One of my professional clients whose area of influence crosses over into my extra-curricular, music addicted existence is a brilliant organisation called Sound and Music. They were formed around 2 years ago from a group of other organisations that included the Sonic Arts Network and the Contemporary Music Network to promote, support and spread the love for sound art and experimental new music in the UK.
Through working with them over the last year, I've had a whole new worlds of aural exploration opened up to me by sonic legends such as Bill Fontana, Chris Watson, Nicholas Collins and Keith Rowe, all of whom I've had the privilege to meet in person. Thurdsay night it was Nic Collins and Keith Rowe at BBC Radio 3's annual Cut & Splice festival, which this year takes the poignant theme of transmission - the use of analogue radio in avant-garde performance.

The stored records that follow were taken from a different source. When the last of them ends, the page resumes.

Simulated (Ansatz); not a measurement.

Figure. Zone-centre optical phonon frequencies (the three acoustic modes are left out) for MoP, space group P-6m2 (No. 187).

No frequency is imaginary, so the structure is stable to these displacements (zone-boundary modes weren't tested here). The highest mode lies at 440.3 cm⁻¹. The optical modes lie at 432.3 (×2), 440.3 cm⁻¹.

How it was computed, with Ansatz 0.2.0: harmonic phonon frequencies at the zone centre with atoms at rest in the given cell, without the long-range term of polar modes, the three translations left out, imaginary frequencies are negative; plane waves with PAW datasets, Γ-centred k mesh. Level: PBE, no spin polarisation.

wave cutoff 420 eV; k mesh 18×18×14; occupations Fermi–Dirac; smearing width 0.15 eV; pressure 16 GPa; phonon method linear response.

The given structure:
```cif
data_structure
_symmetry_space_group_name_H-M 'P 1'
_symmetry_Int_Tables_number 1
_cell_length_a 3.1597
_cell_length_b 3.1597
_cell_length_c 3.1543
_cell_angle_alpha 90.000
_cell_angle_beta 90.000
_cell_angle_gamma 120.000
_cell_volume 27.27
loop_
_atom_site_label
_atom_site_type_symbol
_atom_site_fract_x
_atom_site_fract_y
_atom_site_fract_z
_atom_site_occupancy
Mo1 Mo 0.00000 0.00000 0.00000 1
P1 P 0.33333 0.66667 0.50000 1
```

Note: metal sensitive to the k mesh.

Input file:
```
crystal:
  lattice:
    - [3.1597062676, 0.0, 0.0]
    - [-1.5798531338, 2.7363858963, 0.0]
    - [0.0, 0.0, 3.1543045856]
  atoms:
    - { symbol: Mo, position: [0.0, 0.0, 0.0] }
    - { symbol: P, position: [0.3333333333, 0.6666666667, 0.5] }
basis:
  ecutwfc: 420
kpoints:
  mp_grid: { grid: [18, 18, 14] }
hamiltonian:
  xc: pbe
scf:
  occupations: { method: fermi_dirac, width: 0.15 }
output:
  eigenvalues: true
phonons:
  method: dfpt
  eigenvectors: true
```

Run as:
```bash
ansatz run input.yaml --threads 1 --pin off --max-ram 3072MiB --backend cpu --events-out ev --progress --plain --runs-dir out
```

The setting for Cut & Splice is Wilton's Music Hall near Tower Hill - the oldest surviving building of it's kind in the world. If you've not been there before it's worth it just for a trip to the bar (built around 1725), so that you can see the original wooden trims, peeling paint and crumbling masonry. It really is like stepping back in time. With the distorted, warped sounds of crackling radio signals pervading the air for Cut & Splice it takes on a truly magical feel.
First up was hand built electronic instrument pioneer Nic Collins, whose 1985 performance work Devil's Music used a intricate web of analogue pedals and effects to capture and loop live radio signals, effectively allowing Nic to DJ between radio broadcasts, with FX provided by looped static and white noise.
Due to his location and the time specific nature of broadcast radio, each performance is entirely unique and reflective of the time and culture it is performed in (a common feature of many of the works in the festival). You can get hold of vinyl reprint of recordings Nic made in 1987, including a piece performed in New York sampling dance and hip-hop stations that is credited as prefiguring glitch hop by about 15 years!
Since I missed his workshops earlier in the week, I managed to collar Nic for a quick chat after his performance at Wilton's. He told me that he now uses a MacBook to run a programme that performs the same function as his original setup, which he has available for a free download from his website! I'm looking forward to testing it out. I'm also very intrigued by Nic's book on how to make your own handmade electronic instruments.
Another act that highlighted very similar themes to Nic's was a group conducted by Keith Rowe, of pioneering 60s experimental group AMM, performing a version of 4 Systems by open form, NY composer Earle Brown . The score, made up of a four series of black lines, looks like it way originally written for keyboard and "may be played in any sequence, either side up, at any tempo."
Keith Rowe's group had adapted this to involve four people tuning in and out of static and broadcasts. I presume that they took the 'width of the keyboard' indicated by each set of long parallel lines to be the width of their tuner bands (I should really have asked Keith about this, but instead ended up talking about beer when I met him). The effect of doing this in East London was a beautiful amount of urban beats and bashment pirate station type adverts creeping into the mix, giving it a great uptempo feel most of the way through.
If you're still wondering who Keith is by the way, in the 1960s he was credited by Syd Barret as being an influence on his guitar playing. Unlike poor Syd though, who lost the plot quite early on, Keith went on to do far more radical things with his guitar.
The final act of the night was Tetsuo Kogawa, a cultural activist who helped lead a movement for free radio (rather than the one state controlled channel in each city) in Japan in the 1980s. Using small, handmade transistor units this helped feed an explosion of alternative youth culture in the country.
Tetsuo's radio art takes on a shamanistic performance aspect, as he builds transistors in from of you using electromagnets and the proceeds to conjure beautiful noises from them through the use of his hands, a pippet of water and further magnets. It's truly mesmerising.
I'm heading back to Wilton's tonight for the last day of the festival, where we'll see classic works written for radio's as instruments by John Cage (of recent 4'33" notoriety) and Karlheinz Stockhausen performed by Apartment House, as well as live performance by Ma Le Pert (Tony Condrad). All weekend there's also an installation by John Wynne (of Saatchi exhibition fame) and a beautiful film by Esther Johnson about Gerry Wells, curator of the British Vintage Wireless and Television Museum.
Of course this is all very poignantly timed with the impending digital switch-over in the UK and it's only £12 on the door.